That was the idea. Mills was working to become a pro player in his own right, but he also represented a valuable learning tool for the ex-Raptors all-star, who on Friday made his return to Toronto for the first time since last summer’s shocking trade (you may have heard something about it).

“It was intense,” recalls Mills, looking back on his earliest memories of DeRozan. The two would spend long hours in a sweaty gymnasium, playing full-court games of one-on-one — a challenge even the NBA’s best defensive guards would struggle with, let alone one who was trying to address his own deficiencies on that end of the floor.

As he developed in the years since, DeRozan’s name — his brand, if you will — has been built on two things: loyalty and hard work. That hot summer in Oakland spent chasing Mills around the gym required plenty of the latter.

“It was the first time I had gotten a glimpse into the work ethic that DeMar had,” Mills says following San Antonio’s 120-117 loss to the Raptors in front of a notably loud, sold-out Scotiabank Arena crowd. “We’re both totally different players but were really able to feed off each other during what felt like the first process to becoming an NBA player. I loved it.”

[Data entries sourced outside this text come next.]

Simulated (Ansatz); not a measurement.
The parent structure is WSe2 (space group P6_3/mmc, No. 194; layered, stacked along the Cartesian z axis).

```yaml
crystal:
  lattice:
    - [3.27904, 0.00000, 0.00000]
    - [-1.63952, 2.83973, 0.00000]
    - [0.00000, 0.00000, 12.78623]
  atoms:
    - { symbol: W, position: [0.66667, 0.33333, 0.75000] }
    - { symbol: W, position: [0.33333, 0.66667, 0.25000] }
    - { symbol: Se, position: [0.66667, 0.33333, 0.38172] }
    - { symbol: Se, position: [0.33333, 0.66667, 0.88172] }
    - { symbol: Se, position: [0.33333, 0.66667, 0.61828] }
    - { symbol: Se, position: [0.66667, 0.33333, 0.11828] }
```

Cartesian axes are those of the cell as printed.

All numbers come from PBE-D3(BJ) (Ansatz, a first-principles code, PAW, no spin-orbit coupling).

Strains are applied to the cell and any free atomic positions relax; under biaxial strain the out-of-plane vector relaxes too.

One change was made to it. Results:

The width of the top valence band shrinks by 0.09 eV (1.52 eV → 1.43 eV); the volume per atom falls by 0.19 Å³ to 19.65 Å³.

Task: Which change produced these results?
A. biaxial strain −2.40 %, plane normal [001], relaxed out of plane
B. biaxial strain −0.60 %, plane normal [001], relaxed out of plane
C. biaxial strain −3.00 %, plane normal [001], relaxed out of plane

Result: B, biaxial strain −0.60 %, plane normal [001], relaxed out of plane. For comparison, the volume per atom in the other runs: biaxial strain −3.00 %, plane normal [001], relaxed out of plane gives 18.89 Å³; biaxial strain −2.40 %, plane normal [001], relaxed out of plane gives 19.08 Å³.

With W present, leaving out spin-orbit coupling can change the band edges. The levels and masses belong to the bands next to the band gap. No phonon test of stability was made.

Their paths went in decidedly different directions from there. The Raptors drafted DeRozan with the ninth overall pick, tabbing him as their star-of-the-future shortly thereafter. Mills fell to the second round, the 55th overall pick, selected by the Portland Trail Blazers.

After two seasons in Portland that featured several trips back and forth to the G League, Mills signed with the Spurs as a free agent ahead of the 2011-12 season. He would spend two of his next three seasons competing in the NBA Finals, establishing himself as San Antonio’s sparkplug and a key weapon off the bench, and has seen playoff ball every season since.

While DeRozan’s star rose higher — by his fifth NBA season he was a consistent 20 point-per-game scorer and a perennial all-star — his Raptors teams never got near the post-season success of Mills and the Spurs, the true measure of success in the NBA.

This season has been trying for DeRozan. He left the place he wanted to call home — and not by choice. And while he’s joined an iconic organization with the Spurs, playing for an all-time great coach in Gregg Popovich, the season has had its challenges as he’s looked to establish his role in his new setting. For the first time in four seasons, he wasn’t named an all-star, and at 33-27, his team is fighting for a playoff spot, currently tied for the eighth seed in the NBA’s competitive Western Conference.

There have been notable differences in his game, like his increased responsibility as a passer on a Spurs team that lacks a high level at the point guard position. On Friday, he led San Antonio with eight assists and is carrying an average of 6.1 assists per game on the season, a career-high that breaks the mark he’d previously set last season.

But by crunch-time in what was an exciting back-and-forth finish, his team turned to DeRozan to get to the free-throw line and make shots down the stretch, as had been the case throughout his Raptors career.

Still, it’s impossible to ignore the evolution’s in DeRozan’s career. And whatever he achieves it will have been through trademark hard work.

Mills, who generally sits beside DeRozan on flights as the two spend a lot of time together off the court, knew that DeRozan’s legendary work ethic was an integral component to his success long before either were NBAers.

Now that they’re teammates it’s more clear than ever.

“I loved working with him, but then the gap that we had from then until now was obviously nine years,” says Mills. “Now that I have a chance to be a teammate…I love playing with him on the floor, and I love the way that he goes about his business.”